Text & Interview: Alec Coiro
Photo: Olimpia Dior
According to Olimpia Dior, there is a renaissance of performance art occurring in New York right now, and looking at the images she filed and the shows she’s describing, we certainly believe her. On display today we have images and short clips from performance Dior attended at The Hole, at Wild Project as part of Current Sessions, as well as a more private affair she was invited to. The performance at The Hole was a fully theatrical affair by Jamie Warren. Samantha CC, who we interviewed for this piece, was part of the performance at Wild Project, along with two performers who Olimpia identifies by the handles: @okaynickay and @gonzalezgonzalezz. You’ll also see images from a private event she visited featuring Becca Breh Warzer.
Read on for our interview with Samantha CC.
For those who might have missed the performance at Wild Project, can you describe it for us?
Sanctuary is a multi-media performance piece that explores technology’s ability to be both a constraining and liberating force. On a larger scale, it is using this as a metaphor for one’s relationship with the self. A person can look inward in a very shallow way, and find this continuous loop of self-defeating thoughts, but if they look deeper and push past that, there’s a whole world of expansive exploration possible within your own mind. I think the way people generally consume “information” through social media, vs the possibilities that technology opens up in terms of community, aesthetics, and global communication is a mirror of what happens with the process of self-discovery.

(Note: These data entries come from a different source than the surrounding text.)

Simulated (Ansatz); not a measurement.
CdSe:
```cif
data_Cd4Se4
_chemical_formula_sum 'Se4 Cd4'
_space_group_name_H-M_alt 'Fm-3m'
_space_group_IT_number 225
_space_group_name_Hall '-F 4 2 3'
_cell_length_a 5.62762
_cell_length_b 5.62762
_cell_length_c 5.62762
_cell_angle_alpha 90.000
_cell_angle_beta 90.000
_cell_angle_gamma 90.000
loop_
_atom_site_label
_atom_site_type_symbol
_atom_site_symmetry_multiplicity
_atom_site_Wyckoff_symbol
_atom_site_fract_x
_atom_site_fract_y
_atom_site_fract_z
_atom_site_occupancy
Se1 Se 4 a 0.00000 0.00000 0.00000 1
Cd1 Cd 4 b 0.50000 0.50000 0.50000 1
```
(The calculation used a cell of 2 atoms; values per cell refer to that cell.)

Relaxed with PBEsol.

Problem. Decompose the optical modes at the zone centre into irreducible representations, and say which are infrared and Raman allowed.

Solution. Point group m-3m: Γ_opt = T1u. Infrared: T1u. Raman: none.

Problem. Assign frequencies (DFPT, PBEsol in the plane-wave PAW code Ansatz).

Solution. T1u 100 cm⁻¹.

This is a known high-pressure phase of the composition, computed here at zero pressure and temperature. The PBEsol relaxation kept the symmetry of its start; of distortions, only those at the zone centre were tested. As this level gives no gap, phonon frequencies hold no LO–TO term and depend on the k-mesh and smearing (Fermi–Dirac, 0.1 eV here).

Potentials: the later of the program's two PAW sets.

In the performance, I play a “user” named Nona who has become consumed by a loop of harmful information disseminated through social media. As a result she is in a very painful state of existence that ends in a suicide, or a moment of self-obliteration. From there she is able to emerge into a new realm, which in the context of the piece is also mediated, but greatly expansive. She is able to imagine new realities within this space and immediately start to live them. It is sort of like a new birth emerging from a destructive incident. I’m not advocating suicide, but I do think something, usually, something within, needs to be destroyed to bring forth a new mode of discovery. Cracking the egg shell, ripping the membrane, tearing the hymen.
The performance itself is a combination of dance, experimental electronic music, and 3D animation.
What was the significance of the costume you wore?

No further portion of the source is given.